Manager’s Guide to Learning Styles in Business

By February 23, 2017 May 31st, 2023 Building a Better Team

Last Updated on May 31, 2023 by Dave Schoenbeck

Much has been said about how individuals have unique approaches to learning and different learning styles in business, including why some people flourish while others struggle in various settings. Likewise, we process data differently depending on our strengths, weaknesses, backgrounds, experiences, and preferences.

A professor is at the head of the class teaching in many different ways


As a business owner or executive, what would be the best method for understanding and accommodating your teammate’s learning styles in business, given that not everyone learns effectively in the same way?

Let’s explore four different learning styles in business categorized by scholars and scientists to help you create an ideal working environment where everyone can contribute and succeed.

1. Attending Learners
Attending is a learning style that primarily examines the context of how presented information is valued and evaluated. In addition, it concerns an individual’s interest in learning and the level of commitment and focus when exposed to new information.

Attending learners fall into two main categories: one set of learners is effective at concentrating on the core message and is not bothered by most interruptions within the learning environment. The other group notices everything in the learning environment and may let distractions interfere with the presented information.

2. Translating Learners
Learners with this individual learning style rely on certain people to make sense of the information. All humans use some form of translation in learning, though some gain more from this than others. There are three main translating learner groups: Dependent Translating, Collaborative Translating, and Autonomous Translating.

While Dependent learners require a leader or trainer to help translate the information, Collaborative learners depend on group discussions or team activities. On the other hand, autonomous learners value self-reliance – they challenge assumptions and reflect upon information by themselves.

3. Relating Learners
The Relating learning style is often the most recognized and focused on approach in schools and other educational settings. Relating learners look at their existing knowledge and link it with their perception of the new information presented. This individual learning style hthrees 3 subcategories:

Visual learners (seeing, writing) effectively use visual references to connect information to an overall idea.

Auditory learners (hearing, reading) prefer to gain information by hearing it. Additionally, these individuals may have difficulty working in silent atmospheres – they need background noise.

Kinesthetic learners (doing, creating) participate in physical activities to process information and are often called “hands-on learners.” Essentially, they learn through demonstrations, experiences, and trial and error.

4. Understanding Learners
This approach involves an individual’s preference for managing, connecting, and refining the information they receive to be used when needed. It’s about taking essential data or information and applying it to a more significant situation.

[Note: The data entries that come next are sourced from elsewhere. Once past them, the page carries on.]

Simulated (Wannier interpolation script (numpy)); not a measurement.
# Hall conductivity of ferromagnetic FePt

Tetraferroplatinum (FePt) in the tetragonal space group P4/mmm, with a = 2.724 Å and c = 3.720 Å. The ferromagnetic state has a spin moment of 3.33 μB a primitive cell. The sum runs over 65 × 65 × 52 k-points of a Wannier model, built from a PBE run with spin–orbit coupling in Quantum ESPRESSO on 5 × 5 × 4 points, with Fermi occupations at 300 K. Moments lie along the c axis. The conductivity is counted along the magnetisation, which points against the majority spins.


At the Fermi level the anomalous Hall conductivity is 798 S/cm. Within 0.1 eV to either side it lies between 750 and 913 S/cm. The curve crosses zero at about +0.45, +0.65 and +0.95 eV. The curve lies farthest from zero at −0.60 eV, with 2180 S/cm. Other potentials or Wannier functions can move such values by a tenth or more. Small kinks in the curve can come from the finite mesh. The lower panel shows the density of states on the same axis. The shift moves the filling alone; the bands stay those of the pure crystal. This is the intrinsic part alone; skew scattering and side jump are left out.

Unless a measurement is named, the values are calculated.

Understanding learners fall into two subcategories: Global Understanding learners and Analytical Understanding learners. Global learners see the big picture and read between the lines, while Analytical learners focus on details, consistency, and objectivity.

Recognizing different learning styles in business is crucial in understanding how employees process information and which working environment will help them thrive and succeed. Practical training will keep you ahead of your competition and provide a competitive organization your people will be proud to work for.